We Christians do have every reason to be the most joyful people on earth and to laugh easily and   readily  because  Christianity teaches that God is an ever loving Person, Whose mercy endures forever. We’re told  God’s Mercy is above all His works, that He is   by Nature, Mercy itself! And also because Everlasting Life in the Land of the Living, awaits us! That should make Christians (Catholics) deliriously joyful, with smiling faces and sunny dispositions even in hardships.
 Interestingly talking about God’s mercy,, there is a strand in Franciscan Speculative Theology that suggests, even the creation of that state  we  call  Hell, was an act of Divine Mercy towards the Fallen Angels. So intense was their hatred of God after the Fall that, it would have been a greater Hell for them to remain in the Divine Presence. So God, mercifully cast them out! I think it was either Bonaventure, or Scotus, who proposed that theory.

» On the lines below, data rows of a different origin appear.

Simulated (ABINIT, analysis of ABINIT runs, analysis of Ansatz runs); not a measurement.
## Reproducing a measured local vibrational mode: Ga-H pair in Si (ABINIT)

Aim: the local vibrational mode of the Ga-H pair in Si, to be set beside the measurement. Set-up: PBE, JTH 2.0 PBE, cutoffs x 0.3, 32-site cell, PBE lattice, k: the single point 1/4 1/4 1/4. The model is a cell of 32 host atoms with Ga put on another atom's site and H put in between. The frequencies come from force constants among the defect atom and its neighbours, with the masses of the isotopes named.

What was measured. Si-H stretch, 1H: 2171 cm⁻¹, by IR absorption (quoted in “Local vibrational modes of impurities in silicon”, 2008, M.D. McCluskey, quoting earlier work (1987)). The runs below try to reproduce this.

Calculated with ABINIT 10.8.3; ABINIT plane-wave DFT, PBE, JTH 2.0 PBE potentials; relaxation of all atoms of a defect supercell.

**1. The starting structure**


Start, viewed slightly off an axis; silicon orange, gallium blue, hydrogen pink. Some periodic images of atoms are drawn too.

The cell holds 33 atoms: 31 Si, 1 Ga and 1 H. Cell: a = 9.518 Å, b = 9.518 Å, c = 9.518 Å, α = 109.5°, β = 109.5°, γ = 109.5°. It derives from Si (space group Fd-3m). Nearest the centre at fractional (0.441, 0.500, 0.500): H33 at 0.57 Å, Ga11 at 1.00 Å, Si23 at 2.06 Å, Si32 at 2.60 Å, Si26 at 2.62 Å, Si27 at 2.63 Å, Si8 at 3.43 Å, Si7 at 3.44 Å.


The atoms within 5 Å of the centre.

But speaking personally, the super greatest reason Christians have for Joy and happiness as far as I’m concerned , is the Blessed Sacrament, the Real Presence of Jesus  in the tabernacle!  Once the mindboggling reality of the Real Presence takes full possession  of your persona, there is nothing on this earth that can destroy Joy, the fertile soil containing seeds of happiness ever ready to sprout therefrom at least as tiny flowers hard to see.  Talking about “mirth,” could anything be more mirthful? A joke anybody?